17 July 2010

Impact and Momentum Techniques

In a previous post ("ITF Taekwon-Do: From Hard Style Karate to Soft Style Tai Chi") I mentioned that I think ITF Taekwon-Do has more in common with a soft style, as far as power generation is concerned, than a hard style like Shotokan Karate. I explained that ITF Taekwon-Do has evolved into using similar mechanics employed in "fa jin," employed by soft style martial arts.
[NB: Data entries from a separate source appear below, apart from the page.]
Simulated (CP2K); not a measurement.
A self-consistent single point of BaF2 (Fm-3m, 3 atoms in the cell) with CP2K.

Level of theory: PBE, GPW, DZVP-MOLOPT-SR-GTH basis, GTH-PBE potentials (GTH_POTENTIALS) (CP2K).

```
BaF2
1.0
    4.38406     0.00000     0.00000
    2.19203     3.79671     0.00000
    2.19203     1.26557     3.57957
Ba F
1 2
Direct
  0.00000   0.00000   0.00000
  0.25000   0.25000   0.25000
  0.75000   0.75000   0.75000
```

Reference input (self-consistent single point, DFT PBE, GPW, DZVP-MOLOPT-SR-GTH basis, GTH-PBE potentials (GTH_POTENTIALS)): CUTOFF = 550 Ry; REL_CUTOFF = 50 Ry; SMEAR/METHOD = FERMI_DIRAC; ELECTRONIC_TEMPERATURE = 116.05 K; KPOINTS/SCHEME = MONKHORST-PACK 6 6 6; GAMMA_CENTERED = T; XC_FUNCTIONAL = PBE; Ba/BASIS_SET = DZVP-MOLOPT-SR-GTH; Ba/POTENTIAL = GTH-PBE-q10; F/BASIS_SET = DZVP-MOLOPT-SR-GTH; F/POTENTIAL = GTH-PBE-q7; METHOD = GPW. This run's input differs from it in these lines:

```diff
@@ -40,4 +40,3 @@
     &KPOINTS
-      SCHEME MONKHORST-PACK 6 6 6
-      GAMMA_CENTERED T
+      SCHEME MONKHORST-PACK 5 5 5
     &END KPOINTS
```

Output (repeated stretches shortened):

In the video below, Glen Levy explains "fa jin" as impact oriented techniques, rather than momentum oriented techniques. He mentions hard style martial arts that uses linear style attacks and names Karate as an example of such a hard style that uses momentum oriented techniques. He also names Taekwon-Do as another hard style example. For most Taekwon-Do styles this would be a fair assessment. However, ITF Taekwon-Do has evolved much since its days as merely Korean Karate. It is my conviction that modern ITF Taekwon-Do, when adhering to its inherent principles, is not a 100% hard style -- like Japanese Karate -- any more, and that when Levy describes the fa jin principle, that is in fact how modern ITF Taekwon-Do performs its techniques -- even its longer, pulling-back techniques. ITF Taekwon-Do uses kinetic chaining where one muscle groups contributes to the force of the next muscle group, it requires the practitioner to "explode" from a relaxed posture, almost like "a sneeze", and then it requires complete relaxation -- a "sinking feeling" -- after the technique has reached its target



While I am convinced that ITF Taekwon-Do is not a 100% hard style any more, I am also convinced that its far from being a 100% soft style. The transition is still in progress and I doubt a full conversion from complete hard style to complete soft style will ever occur. Rather, I believe that ITF Taekwon-Do is attempting a balance somewhere between hard and soft style principles.

For this reason, what we see is actually a big number of techniques that are performed as impact techniques and a big number that are momentum techniques, to use Glen Levy's description. A reverse turning kick, for instance, is a momentum kick, while a normal turning kick is an impact kick.

What I'm finding personally exciting is trying to figure out which techniques function better with impact, and which better with momentum.It may even be possible that one technique could function best as either an impact technique or a momentum technique depending on the circumstances.

2 comments:

Stuart said...

Glen's interpretation of the physics involved is badly flawed.
Energy is a measure of work capability, it is not a magic cloud.
Impact is instantaneous, relaxing immediately after the strike may have many benefits, but trapping the impact energy in the target is not one of them. There is only ever speed and weight, and every type of strike from a pushing teep to a fajin punch is a balance/compromise between the two.
Everything that happens after impact is exactly that: something that happens after impact. This "bouncing energy" thinking is a very common error in martial arts physics (both Teri Tom, who wrote an excellent book on the straight lead, and Dan Djurdjevic have been guilty).
Times arrow flies in only one direction, you can't suck impact back out of a collision by being stiff, you can't add impact by removing your hand from the target more quickly (another related idea I have come across once or twice).

Everything reduces beautifully to speed/weight (weight also being a function of structure) on impact, and keeping to these parameters has been an enormous help to me in my understanding.

So then the true value of what Glen is describing has to be an aspect of either weight/structure, or speed, or both.
To me it seems fairly obvious that the "sneezing" aspect is employing sudden muscular contraction across the whole body in a very cohesive fashion, so speed is gained, and of course his structure delivers the weight.
The sudden relaxation has many obvious benefits; from a relaxed position you can strike again immediately , a relaxed arm wont pivot the body if a punch is deflected, you wont be unbalanced by subsequent pushing after the the collision, and not least of all - you are not wasting energy after the job is done.

SooShimKwan said...

Hi Stuart,

Thanks for this. Yes, I'm also quite happy with F=M.a

That has always been for me one of the great attractions to ITF TKD. Even though the ITF Encyclopaedia does make reference to such Oriental concepts like Ki, it is not foundational to the style -- it all comes down to simple Newtonian physics.